What Was So Unique? Not Passwords, I Hope?!

Absolutely not. The problem in question wasn't about sensitive data (passwords, secrets, keys, etc.), which shouldn't be stored in a repo. Almost all of the differences were path and hostname specific bits sprinkled with a few contact settings that differ between the dev/test and production environments. This was especially problematic for a couple of included libraries/plugins as those configurations live deep in the source. All told, there are exactly six files that differ in substantial ways between the two environments, so it was just "easier" to ignore the problem. Until it wasn't.

What Changed? Why Tackle This?

Fixing the root problem really requires a substantial effort in re-architecting some of the app which isn't worth the effort for six files. It's complicated to write out exactly why as it's easier shown, but to cite a former supervisor: "Broken gets fixed; shoddy lasts forever." This isn't broken, it's just poorly designed. A proper fix isn't worth the effort, so it's "better" to find a workaround.

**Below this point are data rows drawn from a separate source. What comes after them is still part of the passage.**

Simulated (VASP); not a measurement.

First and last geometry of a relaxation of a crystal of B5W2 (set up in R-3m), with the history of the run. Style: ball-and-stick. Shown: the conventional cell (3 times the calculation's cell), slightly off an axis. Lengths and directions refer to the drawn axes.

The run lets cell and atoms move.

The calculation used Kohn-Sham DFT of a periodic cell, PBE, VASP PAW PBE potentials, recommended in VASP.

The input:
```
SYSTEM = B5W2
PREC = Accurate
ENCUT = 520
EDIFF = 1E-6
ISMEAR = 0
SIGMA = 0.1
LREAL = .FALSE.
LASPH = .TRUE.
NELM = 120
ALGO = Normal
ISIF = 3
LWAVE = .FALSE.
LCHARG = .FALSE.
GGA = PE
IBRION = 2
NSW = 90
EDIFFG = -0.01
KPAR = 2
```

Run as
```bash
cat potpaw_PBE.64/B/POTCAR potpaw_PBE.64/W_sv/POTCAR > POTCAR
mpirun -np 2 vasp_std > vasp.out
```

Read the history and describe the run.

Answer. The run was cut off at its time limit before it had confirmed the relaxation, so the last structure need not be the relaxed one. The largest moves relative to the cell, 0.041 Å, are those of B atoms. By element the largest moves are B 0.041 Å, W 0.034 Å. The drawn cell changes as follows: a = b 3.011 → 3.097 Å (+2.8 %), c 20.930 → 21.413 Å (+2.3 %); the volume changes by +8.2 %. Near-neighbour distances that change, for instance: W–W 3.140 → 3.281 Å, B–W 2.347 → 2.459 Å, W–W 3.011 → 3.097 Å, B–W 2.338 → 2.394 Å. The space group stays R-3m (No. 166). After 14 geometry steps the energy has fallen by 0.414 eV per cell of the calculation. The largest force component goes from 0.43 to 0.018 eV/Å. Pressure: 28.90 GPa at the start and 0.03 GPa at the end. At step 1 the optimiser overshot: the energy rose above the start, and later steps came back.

The need of a workaround finally came to a head when I needed to make a substantial change throughout the application stack to address a deprecated library, which I decided to tackle this past February. The changes themselves weren't complicated, but as they were embedded throughout the application codebase it was not going to be feasible to remember which things were in which state between the two repos. It was time to bite the bullet and merge the repos. Except I had to figure out how to handle those six files.

Enter: The Hook!

I consulted The Google for advice on how to do something like this. After a couple of failed starts with Git merge strategies, I discovered Git Hooks. And suddenly it became obvious, just as it's written in the Git book on Git Hooks:

The post-merge hook runs after a successful merge command. You can use it to restore data in the working tree that Git can’t track, such as permissions data. This hook can likewise validate the presence of files external to Git control that you may want copied in when the working tree changes.

This is exactly what I needed, since a git pull is always a git merge. By having a post-merge hook always copy in the requisite/applicable files based on the branch, I could solve my issue.

The next challenge was to make the hook behave the way I need, and to do so consistently without having to remember anything. Hooks are clone-specific, and not part of the repository managed in GitHub, so I could just manage each environment's hooks separately. However, in addition to the two primary host environments for this app: dev/test and production, tracking with the dev and main branches respectively and never changing, I also have a localized dev environment in which all the code is written and where I often switch branches. It made sense given the "three disparate hosts" to include the hook code in the repo.

How Does A Git Hook Work?

At its core, a Git Hook is nothing more than a script trigger on an action. So for post-merge, after a merge is completed the script/code in .git/hooks/post-merge is executed. It could be used as a friendly text reminder of how awesome you are:

#!/bin/bash
printf '\nPost-merge hook complete. You know how to rock Git!\n\n'

The reality is that a friendly message, self-affirming as it may be, actually doesn't do anything meaningful with the code. However, anything you can do in Bash can also be done in a Hook. Enter major possibilities!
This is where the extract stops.